Building an interpretable machine learning model to predict loan approval outcomes and identify the key factors driving lending decisions.
Using Logistic Regression, I built a loan approval prediction model, using various stock & engineered features, which achieved an accuracy score of 75.7. My feature analysis revealed that Credit History is the most influential feature in loan approval decisions, while income-related features had surprisingly minimal impact.
Banks often process large amounts of loan applications daily, requiring quick yet accurate decisions that balance risk management with customer service. Understanding which factors truly drive approval decisions helps optimize business processes and aid applicants in submitting stronger applications.
Goal: Can I build a logistic regression model that accurately predicts loan approval outcomes while revealing which applicant characteristics have the most impact to lenders?
I selected Logistic Regression because interpretability was key to solving the business problem. Users not only want to know if their loan is rejected, but why it was rejected. This is something a 'black-box' model like XGBoost or random forest could not provide.
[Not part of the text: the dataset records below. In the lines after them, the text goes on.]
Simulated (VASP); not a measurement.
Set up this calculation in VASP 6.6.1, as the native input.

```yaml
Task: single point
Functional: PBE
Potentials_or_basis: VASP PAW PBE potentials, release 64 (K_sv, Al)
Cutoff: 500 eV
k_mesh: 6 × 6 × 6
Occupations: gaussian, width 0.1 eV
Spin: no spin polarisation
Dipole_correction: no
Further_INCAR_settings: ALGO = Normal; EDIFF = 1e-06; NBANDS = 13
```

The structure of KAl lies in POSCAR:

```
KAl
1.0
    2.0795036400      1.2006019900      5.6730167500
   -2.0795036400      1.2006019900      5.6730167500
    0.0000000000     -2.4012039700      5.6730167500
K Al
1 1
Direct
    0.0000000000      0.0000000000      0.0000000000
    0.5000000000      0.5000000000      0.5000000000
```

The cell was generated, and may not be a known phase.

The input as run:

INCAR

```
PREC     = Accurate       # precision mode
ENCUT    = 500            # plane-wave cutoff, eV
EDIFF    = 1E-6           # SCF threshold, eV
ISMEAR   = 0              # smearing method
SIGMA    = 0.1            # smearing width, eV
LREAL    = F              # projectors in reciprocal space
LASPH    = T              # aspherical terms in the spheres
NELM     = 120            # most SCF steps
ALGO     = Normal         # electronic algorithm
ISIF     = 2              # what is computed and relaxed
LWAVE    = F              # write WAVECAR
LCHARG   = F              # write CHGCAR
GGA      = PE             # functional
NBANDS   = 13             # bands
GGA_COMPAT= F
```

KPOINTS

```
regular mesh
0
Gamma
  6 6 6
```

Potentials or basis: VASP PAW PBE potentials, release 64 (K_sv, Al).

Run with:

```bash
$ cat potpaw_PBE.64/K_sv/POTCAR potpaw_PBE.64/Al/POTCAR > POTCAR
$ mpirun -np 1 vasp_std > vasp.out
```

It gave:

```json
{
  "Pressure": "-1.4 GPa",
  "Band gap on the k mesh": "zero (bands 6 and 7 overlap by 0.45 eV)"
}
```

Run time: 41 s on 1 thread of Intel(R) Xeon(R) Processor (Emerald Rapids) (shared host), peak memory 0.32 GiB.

With SHAP values 3-4x larger than any other feature, credit history overwhelmingly determines if the loan is approved or not. Applicants with positive credit history see approval rates dramatically higher than those without.
At the start of this project, one of my pre-conceptions with loans would be the importance of income. However, income-related features showed minimal SHAP importance. The model suggests lenders weight repayment track record far above current earnings.
The model correctly predicted 140 of 185 test cases (28 true negatives, 112 true positives), with particularly strong recall (85%) for approved loans. The 25 false positives indicate conservative tendencies in borderline cases.
Recommendation: Financial institutions should prioritise credit history above all else, as it's the primary driver of loan decisions. Applicants should be clearly informed that building a strong credit history matters more than income when applying for loans. For model deployment, the false positive rate suggests adding a manual review step for predicted approvals where other predictive features are weaker.
This project reinforced the value of explainable AI in high-stakes domains. While a XGBoost or random forest model might have achieved 80%+ accuracy, the SHAP-based insights into lending behavior are more valuable to the business requirements, than those few extra percentage points.
If I revisited this analysis, I would trial different models before settling on Logistic Regression, and explore more feature engineering, as the features I created didn't meaningfully improve the models accuracy. I'd also review the predictions to ensure any biases embedded in credit history data don't disproportionately affect certain demographics, such as gender or age.